About CReST

Culturally Relevant STEM (CReST)

CReST develops rigorous and relevant learning supplements
with support curricula and modular kits for hands-on experiences and motivates community engagement via deep connections to museums and institutions where objects of historical, scientific, artistic, or cultural interests are curated and conserved. 

CReST increases the diversity, equity and interest of student learners in STEM  through structured, hands-on, and transdisciplinary learning experiences where students are exposed to artifacts that connect traditionally siloed educational experiences in science, social studies, and engineering in multiple days of instruction. 

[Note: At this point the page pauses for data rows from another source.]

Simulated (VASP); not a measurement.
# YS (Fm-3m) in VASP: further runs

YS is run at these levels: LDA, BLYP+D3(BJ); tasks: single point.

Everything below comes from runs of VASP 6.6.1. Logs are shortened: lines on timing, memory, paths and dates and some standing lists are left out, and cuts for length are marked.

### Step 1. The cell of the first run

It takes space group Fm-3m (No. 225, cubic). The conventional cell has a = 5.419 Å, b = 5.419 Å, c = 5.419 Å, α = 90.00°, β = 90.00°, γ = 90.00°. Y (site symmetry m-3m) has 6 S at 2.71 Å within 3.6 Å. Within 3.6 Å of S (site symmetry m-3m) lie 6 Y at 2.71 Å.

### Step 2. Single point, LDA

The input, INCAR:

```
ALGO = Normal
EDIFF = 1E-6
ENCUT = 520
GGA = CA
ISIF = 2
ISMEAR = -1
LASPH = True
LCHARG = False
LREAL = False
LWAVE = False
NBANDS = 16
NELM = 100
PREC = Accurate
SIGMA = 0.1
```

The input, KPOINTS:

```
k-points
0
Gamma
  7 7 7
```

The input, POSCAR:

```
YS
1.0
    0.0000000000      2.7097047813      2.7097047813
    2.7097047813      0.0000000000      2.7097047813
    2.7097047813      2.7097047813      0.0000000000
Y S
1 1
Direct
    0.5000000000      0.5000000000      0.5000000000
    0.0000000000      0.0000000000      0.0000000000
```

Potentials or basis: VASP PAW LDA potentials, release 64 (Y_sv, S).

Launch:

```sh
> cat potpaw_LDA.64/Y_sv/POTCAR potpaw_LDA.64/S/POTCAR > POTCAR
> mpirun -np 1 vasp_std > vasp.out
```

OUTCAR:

Day 2 Sinopia. Students are thinking through a design and tracing their drawing with charcoal pencils on the first layer of plaster, known as sinopia. On day 3, the drawings will be covered by fine layer of malta known as intonachino.

The overarching research goal of CReST is that students from underrepresented minority groups in STEM will demonstrate a greater learning gain in STEM content along with
an increase in STEM self-efficacy and interest through completion of a STEM support curriculum that utilizes artifacts of cultural heritage associated with geographical, ethnological, or sociological elements of the minority group.

The Why 

There has been a continuous trend of decline in STEM interest which has presented an enormous concern to educational institutions, because fewer youth are choosing to major in scientific fields or even take science coursework at the high school or university level (Osborne et al., 2003).
 
This trend is also concerning to business and industry leaders, as well as government policy makers because declining numbers translate into fewer STEM professionals (Lacey Wright, 2009; Maltese Tai, 2011) at a time where an increasingly scientific and technological world requires more STEM oriented skills (NRC, 2011). Although these declines have been observed consistently for youth as a whole, they tend to be most pronounced for girls and particular non-white ethnic minorities (Catsambis, 1995; DeWitt, Osborne, Archer, Dillon, Willis, Wong., 2013; Jacobs, Davis-Kean, Bleeker, Eccles, Malanchuk, 2005; Walters Brown, 2005)
 

Culturally Relevant STEM (CReST). Students build, design, paint and restore their own fresco over the six-instructional days of CReST.